Nothing gawk-y About It

July 31, 2005

Of all the languages available for the Linux platform few have as a long a heritage as awk. Awk has been a standard part of Unix almost from its inception, with the early versions including awk and using it's text processing and manipulation capabilities within some of the standard scripts used to manage the OS.

GNU awk, more affectionately known as gawk, is a compatible version of the awk language--the language is open standard and other awk implementations exist--and it continues to be maintained and developed by Arnold Robbins. Arnold is in fact a long time proponent of open source, has worked with GNU for many years and written numerous books on sed, awk, and other open source technologies.

I talked to Arnold about his latest book, Linux Programming by Example: The Fundamentals, his work with GNU, and what it means to be a maintainer of a GNU project.

LinuxPlanet: Linux Programming By Example takes a slightly different approaching to teaching Linux programming. Could you tell us a bit about the reasoning and approach of this book?

Arnold Robbins: The "Software Tools" books exemplarized the idea that one of the best way to learn about programming is by reading other peoples' programs. And I think this is true; I learned a huge amount reading Software Tools and also by reading code written by people more experienced than I was.

I'd been wanting to write a book on using the Linux/Unix system calls, and here we are today with an abundance of Open Source and Free Software, code that often provides excellent examples of what to do in order to put the kernel to work for you.

I also felt that many programming books use examples that are small and self-contained and easy to present, but not very practical. I wanted to use "real world" code, as much as possible. I think the book succeeds in achieving these various goals.
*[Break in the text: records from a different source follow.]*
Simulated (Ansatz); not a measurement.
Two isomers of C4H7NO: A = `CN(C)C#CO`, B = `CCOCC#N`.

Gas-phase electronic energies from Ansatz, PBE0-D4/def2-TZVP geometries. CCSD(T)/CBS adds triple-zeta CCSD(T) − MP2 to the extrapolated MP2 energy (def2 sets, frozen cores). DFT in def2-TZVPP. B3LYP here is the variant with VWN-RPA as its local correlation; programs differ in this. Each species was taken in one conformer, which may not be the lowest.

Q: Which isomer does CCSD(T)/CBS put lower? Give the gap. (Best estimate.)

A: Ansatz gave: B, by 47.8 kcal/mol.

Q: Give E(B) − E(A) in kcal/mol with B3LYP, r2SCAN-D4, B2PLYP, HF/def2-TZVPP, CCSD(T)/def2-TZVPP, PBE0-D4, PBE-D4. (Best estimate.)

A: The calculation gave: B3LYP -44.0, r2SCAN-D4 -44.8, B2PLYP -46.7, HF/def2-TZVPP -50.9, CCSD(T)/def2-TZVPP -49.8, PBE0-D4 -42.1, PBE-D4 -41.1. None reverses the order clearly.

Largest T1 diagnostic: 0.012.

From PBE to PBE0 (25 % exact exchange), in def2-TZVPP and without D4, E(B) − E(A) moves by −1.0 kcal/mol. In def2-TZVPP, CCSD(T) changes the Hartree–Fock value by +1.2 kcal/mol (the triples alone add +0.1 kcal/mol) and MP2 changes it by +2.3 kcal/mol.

LP: Do you think there's a need for such low-level programming guides?

Robbins: Yes, I do. It's wonderful to program at a higher level of abstraction, such as what Java and Python give you, or in a different way, what the shell gives you.

But there are times when you've got to get as close to the metal as you can, and that calls for C or C++ and direct system calls. Besides, I think it's kind of neat to see the clear relationship between the way the Unix system calls work and the semantics made available at the shell level (I/O redirection, piping), and that in fact it's not really such difficult dark magic after all.